Torn between fatherhood and career, Patrick watches his prospects slip away as technology impacts the newspaper business. His work ethic declines apace. Answering an ad for an intimate, limited-member writer’s circle, Rush hopes to find his own story - or at least a diversion from his problems.

What he discovers is an unfolding nightmare, a confusion between fact and fiction that escapes from one woman’s eerie tale of “a bad man who does bad things” into his own imagination and finally into reality as a serial murderer in Rush’s neighborhood claims one butchered victim after another.

By the end of the tale, most of the members of the writer’s circle are dead and Patrick’s beloved son, Sam, has been kidnapped. Paranoia all but cripples Rush, who has used his experiences in the circle to catapult himself to fame as an author.

An immensely talented writer, as seen in his novel The Wildfire Season, in The Killing Circle Pyper has created a strange mix of eccentric and borderline characters, a tale about writers - from Angela, whose weekly renderings of The Sandman seep into Rush’s subconscious, to William, a giant, frightening individual who writes with escalating violence, intimidating the others in the group.

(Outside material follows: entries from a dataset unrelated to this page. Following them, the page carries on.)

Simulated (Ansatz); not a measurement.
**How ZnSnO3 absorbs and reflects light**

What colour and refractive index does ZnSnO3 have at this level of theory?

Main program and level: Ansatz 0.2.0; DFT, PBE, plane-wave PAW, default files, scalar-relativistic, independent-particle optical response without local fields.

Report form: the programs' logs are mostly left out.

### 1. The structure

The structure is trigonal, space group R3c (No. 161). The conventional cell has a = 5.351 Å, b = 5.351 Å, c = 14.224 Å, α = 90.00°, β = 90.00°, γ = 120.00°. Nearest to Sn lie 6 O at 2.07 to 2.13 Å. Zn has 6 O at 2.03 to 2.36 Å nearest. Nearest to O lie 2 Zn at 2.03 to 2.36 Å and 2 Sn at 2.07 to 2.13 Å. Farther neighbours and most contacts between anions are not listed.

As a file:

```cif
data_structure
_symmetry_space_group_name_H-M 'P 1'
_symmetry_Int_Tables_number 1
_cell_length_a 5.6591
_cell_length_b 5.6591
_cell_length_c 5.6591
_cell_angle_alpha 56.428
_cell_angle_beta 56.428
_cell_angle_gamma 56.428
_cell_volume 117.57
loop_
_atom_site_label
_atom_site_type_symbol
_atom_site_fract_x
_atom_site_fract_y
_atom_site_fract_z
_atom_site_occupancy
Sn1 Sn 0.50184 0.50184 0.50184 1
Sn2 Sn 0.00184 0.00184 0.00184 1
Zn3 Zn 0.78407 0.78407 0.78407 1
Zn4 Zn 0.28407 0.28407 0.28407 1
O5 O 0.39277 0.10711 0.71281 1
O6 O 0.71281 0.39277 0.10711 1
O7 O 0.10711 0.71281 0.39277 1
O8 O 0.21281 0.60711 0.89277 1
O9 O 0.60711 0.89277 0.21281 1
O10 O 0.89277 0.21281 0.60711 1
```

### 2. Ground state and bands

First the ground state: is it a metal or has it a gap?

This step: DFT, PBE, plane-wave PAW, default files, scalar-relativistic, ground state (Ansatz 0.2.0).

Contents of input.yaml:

But Rush is no innocent, and the reader should not trust him either, no stranger to self-deception and dark secrets. More troublesome than the writer-writing-about-writers theme is a lack of motive that undermines the impact of this book, at least for me. I understand the escalation of violence - the murders, the overlapping of fact and fiction - but a concrete motive for the actions eludes me.

I know that Pyper is an exceptionally talented writer, but The Killing Circle is a disappointment on many levels, not the least of which is a resolution that includes a direct question to “Dear Reader”, a rather Victorian conceit. Leave me out of it, please.